Multiple forward passes, tuple mining

Hello,
i want to perform multiple forward passes of full batches with a GPU.
Therefore each batch uses the complete VRAM.
I want to store them temporarily and perform tuple mining with the concatenad batches.
This is my approach but i run out of VRAM:

stored_embeddings = []
stored_labels = []
for i, (inputs, labels) in enumerate(loader):
                # Perform the forward pass
                outputs = model(inputs)
                # Mining on CPU if required
                if cpu_mining:
                    outputs_cpu = outputs.cpu()
                    del outputs
                    torch.cuda.empty_cache()
                    if (i + 1) % cpu_mining == 0:
                        # concat embeddings and pass to miner then compute loss based on them
                        outputs = torch.cat([torch.cat(stored_embeddings), outputs_cpu])
                        labels = torch.cat([torch.cat(stored_labels), labels])
                    else:
                        # fetch more data before mining
                        stored_embeddings.append(outputs_cpu)
                        stored_labels.append(labels)
                        continue

What is the correct way of doing this?
Any help is appreciated.

You are attaching the computation graph with the intermediate tensors on the GPU via outputs_cpu.
Moving outputs to the CPU and deleting outputs will not free the computation graph, since outputs_cpu is still attached to the computation graph as seen here:

model = models.resnet50().cuda()
inputs = torch.randn(8, 3, 224, 224).cuda()
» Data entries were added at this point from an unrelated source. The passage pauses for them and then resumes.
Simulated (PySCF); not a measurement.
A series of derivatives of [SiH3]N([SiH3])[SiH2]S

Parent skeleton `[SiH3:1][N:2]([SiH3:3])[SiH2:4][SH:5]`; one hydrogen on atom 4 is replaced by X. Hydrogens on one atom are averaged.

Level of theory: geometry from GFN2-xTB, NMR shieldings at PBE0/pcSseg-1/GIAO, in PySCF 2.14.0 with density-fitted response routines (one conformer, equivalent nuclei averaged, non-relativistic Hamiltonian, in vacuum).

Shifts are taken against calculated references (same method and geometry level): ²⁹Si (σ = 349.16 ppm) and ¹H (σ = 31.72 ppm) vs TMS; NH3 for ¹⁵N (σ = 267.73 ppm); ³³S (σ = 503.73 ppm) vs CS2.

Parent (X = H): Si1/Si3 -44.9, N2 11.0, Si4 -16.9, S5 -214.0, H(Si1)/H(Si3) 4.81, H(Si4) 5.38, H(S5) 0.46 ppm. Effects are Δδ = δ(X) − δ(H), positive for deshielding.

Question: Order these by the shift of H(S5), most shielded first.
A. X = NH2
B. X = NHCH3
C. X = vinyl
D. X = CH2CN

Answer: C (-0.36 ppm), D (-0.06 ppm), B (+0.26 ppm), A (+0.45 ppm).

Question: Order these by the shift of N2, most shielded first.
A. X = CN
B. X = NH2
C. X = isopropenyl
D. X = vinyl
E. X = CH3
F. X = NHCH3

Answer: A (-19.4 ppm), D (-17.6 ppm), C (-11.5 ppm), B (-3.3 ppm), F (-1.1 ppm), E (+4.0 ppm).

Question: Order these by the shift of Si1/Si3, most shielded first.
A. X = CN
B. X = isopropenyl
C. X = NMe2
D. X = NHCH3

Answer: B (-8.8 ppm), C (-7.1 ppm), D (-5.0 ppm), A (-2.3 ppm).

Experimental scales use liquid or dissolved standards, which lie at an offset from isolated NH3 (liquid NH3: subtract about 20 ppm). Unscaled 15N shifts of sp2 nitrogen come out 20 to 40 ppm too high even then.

print(torch.cuda.memory_allocated()/1024**2)
# 102.32177734375

outputs = model(inputs)
print(torch.cuda.memory_allocated()/1024**2)
# 759.55859375

outputs_cpu = outputs.cpu()
del outputs # this does not delete the intermediates, as outputs_cpu still holds to them
print(torch.cuda.memory_allocated()/1024**2)
# 759.52783203125 !!!

# here you are attaching the outputs_cpu tensor with the entire computation graph
# with intermediates on the GPU
outputs = torch.cat([torch.cat(stored_embeddings), outputs_cpu])

.detach() the outputs before moving them to the CPU and it should properly free the graph in del outputs:

outputs_cpu = outputs.detach().cpu()

Thanks, you are a gem in this forum. Just to be sure this won’t break later backpropagation? Because the docs say: The result will never require gradient. But i guess this does not mean that it removes the old ones?

Detaching the output will break the computation graph and you will not be able to call .backward() on output_cpu or any loss calculated from it.
If you need to call backward and calculate the gradients on output_cpu or any created tensor from it, you would need to keep the computation graph alive but would also store it in each iteration thus increasing the GPU memory.

Then there is no option to keep the gradients and free the GPU?

I’m not sure we are taking about the same issue.
Are you referring to already calculated gradients which are stored in the .grad attributes of the parameters by “keep the gradients”? If so, these .grad attributes will not be changed in any way.
Detaching the output will cut if from the computation graph, which stores the intermediate forward activations (not gradients), which are needed to calculate the gradients in the backward call.

Sorry for beeing imprecise, i mean the forward activations to calculate the gradients in the backward
call.

Ah OK. Yes, you will not be able to delete the forward activations and still be able to calculate the gradients (they are needed in the backpropagation).